Monday, August 22, 2016

From the New York Times: 50 Years of Electoral College Maps: How the U.S. Turned Red and Blue

Another look at a story we cover in both 2305 and 2306 about how the major parties realigned after the election of 1964 - including Texas.

The along graphics are worth your time.

- Click here for the article.

It really begins with the election of 1948 when Southern states pulled support from the Democratic Party following Truman's support for civil rights policies.
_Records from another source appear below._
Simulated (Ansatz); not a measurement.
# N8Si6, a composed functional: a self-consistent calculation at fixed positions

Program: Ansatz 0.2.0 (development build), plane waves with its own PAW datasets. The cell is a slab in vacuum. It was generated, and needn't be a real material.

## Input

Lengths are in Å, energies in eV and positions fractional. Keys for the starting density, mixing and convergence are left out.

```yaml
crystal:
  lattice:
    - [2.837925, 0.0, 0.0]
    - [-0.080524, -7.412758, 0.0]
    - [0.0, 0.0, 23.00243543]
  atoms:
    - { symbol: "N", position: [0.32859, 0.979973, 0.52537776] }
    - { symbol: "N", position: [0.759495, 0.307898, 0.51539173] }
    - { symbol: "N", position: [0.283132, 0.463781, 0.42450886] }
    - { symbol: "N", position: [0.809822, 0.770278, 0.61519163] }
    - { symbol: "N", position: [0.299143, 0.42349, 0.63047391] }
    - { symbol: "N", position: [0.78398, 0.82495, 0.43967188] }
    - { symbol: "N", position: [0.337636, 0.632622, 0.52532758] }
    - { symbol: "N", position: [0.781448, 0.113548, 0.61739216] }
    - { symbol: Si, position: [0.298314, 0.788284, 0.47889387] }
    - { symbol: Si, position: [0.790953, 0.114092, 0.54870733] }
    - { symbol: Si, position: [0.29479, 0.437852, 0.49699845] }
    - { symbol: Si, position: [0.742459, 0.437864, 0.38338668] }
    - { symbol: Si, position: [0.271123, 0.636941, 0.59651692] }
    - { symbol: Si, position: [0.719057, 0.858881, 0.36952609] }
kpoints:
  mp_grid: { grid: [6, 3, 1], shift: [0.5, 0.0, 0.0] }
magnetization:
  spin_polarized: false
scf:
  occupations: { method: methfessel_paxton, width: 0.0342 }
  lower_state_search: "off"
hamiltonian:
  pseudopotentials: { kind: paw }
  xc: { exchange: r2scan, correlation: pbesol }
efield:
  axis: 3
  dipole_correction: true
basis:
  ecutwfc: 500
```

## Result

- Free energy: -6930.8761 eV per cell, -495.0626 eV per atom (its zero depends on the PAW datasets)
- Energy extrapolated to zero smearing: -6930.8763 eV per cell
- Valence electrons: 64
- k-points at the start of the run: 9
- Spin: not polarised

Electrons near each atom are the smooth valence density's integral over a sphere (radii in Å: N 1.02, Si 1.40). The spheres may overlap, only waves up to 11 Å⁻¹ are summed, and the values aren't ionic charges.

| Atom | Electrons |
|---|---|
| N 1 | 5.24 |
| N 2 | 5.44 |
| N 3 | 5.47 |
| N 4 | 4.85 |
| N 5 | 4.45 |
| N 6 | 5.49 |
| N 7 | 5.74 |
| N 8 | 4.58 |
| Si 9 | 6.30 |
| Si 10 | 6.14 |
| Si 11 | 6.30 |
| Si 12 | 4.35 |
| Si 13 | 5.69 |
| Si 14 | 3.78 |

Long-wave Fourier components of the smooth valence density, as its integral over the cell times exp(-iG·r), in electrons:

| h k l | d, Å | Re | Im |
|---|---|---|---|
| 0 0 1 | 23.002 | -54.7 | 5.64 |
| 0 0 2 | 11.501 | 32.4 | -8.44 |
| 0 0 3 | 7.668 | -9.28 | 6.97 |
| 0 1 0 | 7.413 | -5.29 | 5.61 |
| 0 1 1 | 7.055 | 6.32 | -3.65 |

- Click here for that story.

By 1947, as the Cold War with the Soviet Union intensified and the nation was becoming increasingly anti-Communist and intolerant, Harry Truman astonished everyone by suddenly supporting civil rights. Truman had been outraged at the murder and assaults on dozens of black veterans of World War II. Although he once held strong racial biases -- he had used the word "nigger" freely in his speech -- in 1947 he decided to make civil rights a national issue. He authorized a fifteen-man committee on Civil Rights to recommend new legislation to protect people from discrimination. Speaking from the steps of the Lincoln Memorial, Truman became the first president of the United States to address the NAACP. He promised African Americans that the federal government would act now to end discrimination, violence, and race prejudice in American life. Shortly afterward, his panel issued its report confirming that segregation, lynching, and discrimination at the polls had to be ended.
In the election year of 1948, Truman continued to push for civil rights, partially because he felt that it was the right thing to do, and partially because he knew that he had to win the black vote in order to be elected. Although most political analysts predicted a Republican landslide, Truman believed that the election would depend on a handful of cities in the North where the balance of power would be held by black votes. Senator Hubert Humphrey, who was deeply committed to civil rights, had successfully maneuvered the Democratic Party to support a strong civil rights plank in its campaign platform -- much stronger than Truman wanted. One of Truman's strongest arguments in favor of civil rights was that American and Russia were now locked in a deadly "Cold War" and the Russians were using America's Jim Crow policies to win support from the rest of the world. Southerners replied that the civil-rights program was supported by Communists.

Strom Thurmond, Governor of South Carolina, and a group of Southern delegates walked out of the Democratic Convention when the civil-rights platform passed. The dissidents formed the States' Rights party, whose members came to known as Dixiecrats.